When a country lawyer finds a near-feral woman in the woods of his property, he gets an idea. He’ll capture and culture her. With the assistance of his family, he’ll “save” her from her wild ways and bring her to civilization. What could possibly go wrong?
The Woman is the 2011 follow-up to Offspring and is directed by Lucky McKee. Starring Pollyanna McIntosh as The Woman, Angela Bettis as Belle, Sean Bridgers as Chris, Lauren Ashley Carter as Peggy, and Zach Rand as Brian.
Rarely does a film come along that both excites and terrifies me. The Woman is a film that’s been called a must-see horror masterpiece and I agree, but my praise comes with a warning.

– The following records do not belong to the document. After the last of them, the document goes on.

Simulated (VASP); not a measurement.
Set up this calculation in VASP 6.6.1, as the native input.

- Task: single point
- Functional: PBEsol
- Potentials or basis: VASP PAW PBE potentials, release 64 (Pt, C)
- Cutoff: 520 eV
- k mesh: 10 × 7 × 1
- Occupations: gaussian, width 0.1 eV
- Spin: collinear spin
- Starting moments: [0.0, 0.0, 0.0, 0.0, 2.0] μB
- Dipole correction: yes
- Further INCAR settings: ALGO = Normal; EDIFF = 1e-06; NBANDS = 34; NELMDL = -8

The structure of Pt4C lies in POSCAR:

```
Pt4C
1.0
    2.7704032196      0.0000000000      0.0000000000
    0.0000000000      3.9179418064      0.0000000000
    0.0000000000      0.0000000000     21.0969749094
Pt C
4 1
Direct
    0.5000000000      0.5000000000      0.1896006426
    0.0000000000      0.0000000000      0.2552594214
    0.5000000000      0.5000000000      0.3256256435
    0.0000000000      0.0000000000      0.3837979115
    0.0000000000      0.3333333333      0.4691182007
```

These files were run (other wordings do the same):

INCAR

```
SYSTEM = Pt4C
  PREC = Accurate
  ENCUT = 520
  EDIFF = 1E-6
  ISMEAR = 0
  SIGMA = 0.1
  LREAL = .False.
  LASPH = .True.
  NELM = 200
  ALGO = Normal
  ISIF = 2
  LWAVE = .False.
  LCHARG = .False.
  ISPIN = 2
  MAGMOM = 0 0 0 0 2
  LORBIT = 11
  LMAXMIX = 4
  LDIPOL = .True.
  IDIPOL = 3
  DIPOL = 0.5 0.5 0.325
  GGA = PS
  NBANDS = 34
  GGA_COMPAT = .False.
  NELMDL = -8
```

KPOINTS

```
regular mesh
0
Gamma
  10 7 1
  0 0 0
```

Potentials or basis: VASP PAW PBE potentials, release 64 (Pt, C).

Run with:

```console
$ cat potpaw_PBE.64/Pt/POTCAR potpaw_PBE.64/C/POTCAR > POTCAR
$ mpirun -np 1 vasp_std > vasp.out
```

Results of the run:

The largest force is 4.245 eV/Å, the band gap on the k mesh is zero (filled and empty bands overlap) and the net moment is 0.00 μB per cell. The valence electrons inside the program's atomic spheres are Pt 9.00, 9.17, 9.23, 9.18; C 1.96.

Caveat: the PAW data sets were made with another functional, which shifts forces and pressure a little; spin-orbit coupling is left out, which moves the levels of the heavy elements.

The Woman is a deeply disturbing work whose content will not be readily forgotten. Years after seeing the film for the first time, I find myself subconsciously thinking about its visual imagery and motifs. When watching the film again recently in order to write this commentary, I had to repeatedly stop the film and walk away in order to regain my composure.
The Woman has that kind of affect on me.
With themes of misogyny, slavery, domestic abuse, and the fight for dominance, there’s little about the film that doesn’t work to expose the very darkest parts of the human soul. Forget for a moment that the film features graphic depictions of torture, abuse, and sexual assault. At the heart of the film, we’re still talking about a man who thinks he has the right to supplant a woman’s existence with the one he chooses for her. This act – in and of itself – is a kind of violation that I find incredibly distasteful.
It makes for great horror.
I’ve often said that successful horror films hinge on the human factor – empathy and sympathy must be ever-present in the development of the story and its characters. With The Woman, not everyone in the audience is on the same page.
For some, the themes may be presented in too-heavy a hand for comfort. Some will feel it paints all men as evil and all women as oppressed. I’m sorry but I have to take a stand here and say those people are wrong. It’s just a film with a scope limited to this particular man, Chris Cleek, his horrible adolescent son, Brian, and this particular set of women. Saying this film is a depiction of all men and all women is too idiotic to address further.
I mean, come on. It’s not called All the Men and All the Women. It’s called The Woman.
It does raise an interesting point, though, about how “normal” people can become “evil” in a particular set of circumstances.
Even though Chris is shown to be mentally, physically, and sexually abusive to the women in his life, it’s interesting to watch how the rest of the characters begin to change following the arrival of the woman. Especially Belle. As the mousy, abused wife of Chris, she is almost relived to have the focus of her husband’s enmity turned elsewhere.
As for Chris’ bizarre fixation on the woman, I was disgusted (as were most of you, I’m sure) by the affect it has on his son, Brian. In his own right, Brian’s adolescent curiosity with regard to the woman is upsetting and deeply disturbing. From behind his dead shark eyes, you can almost see Brian begin to formulate ideas on how men should treat women and how women should behave in return.
That sh*t is dark and boy does it have a talent for polarizing people. It’s true that a man got ejected from a screening of The Woman at Sundance after verbally complaining about its content. Just do a quick search on the internet and you’ll see magnificently varied audiences reactions from “it’s perverse” to “it’s a freakin’ masterpiece!”
Performances by Angela Bettis and Pollyanna McIntosh fantastically bookend an otherwise utterly grim tale. Sean Bridgers is largely forgettable in the role of Chris Cleek and not because the character is so vile you’ll “block him” from your memory of the film. I have this feeling that Bridgers could have been replaced with someone older, maybe a little grittier to better affect. His age and boyishly curly hair create a near comical air of youthful maliciousness – one born out of curiosity rather than sheer sadism and malevolence, which would have been far grislier and horrifying.
Official site: The Woman
Official trailer:
Jump to the End:
Just watched it today. I agree with you. It’s a definitely a horror and not an exercise in misogyny and sadomasochism (sorta). This could have easily have been Texas Chainsaw Massacre. The father’s method, distances itself from any sorta normalcy, making it extremely unacceptable behavior. That being said, let us not forget that this and probably worse, are happening all over the world. But martyrdom was not Lucky’s intent. This is very much a horror, but it does speak, pretty candidly, about social norms. I enjoyed the film, especially Bettie Page’s performance whoops, Alexa Marcigliano’s. It got ugly real quick, at the end, and as much as I wanted it too hold back, it didn’t, but it’s ambiguous ending was gratifying in a strange way.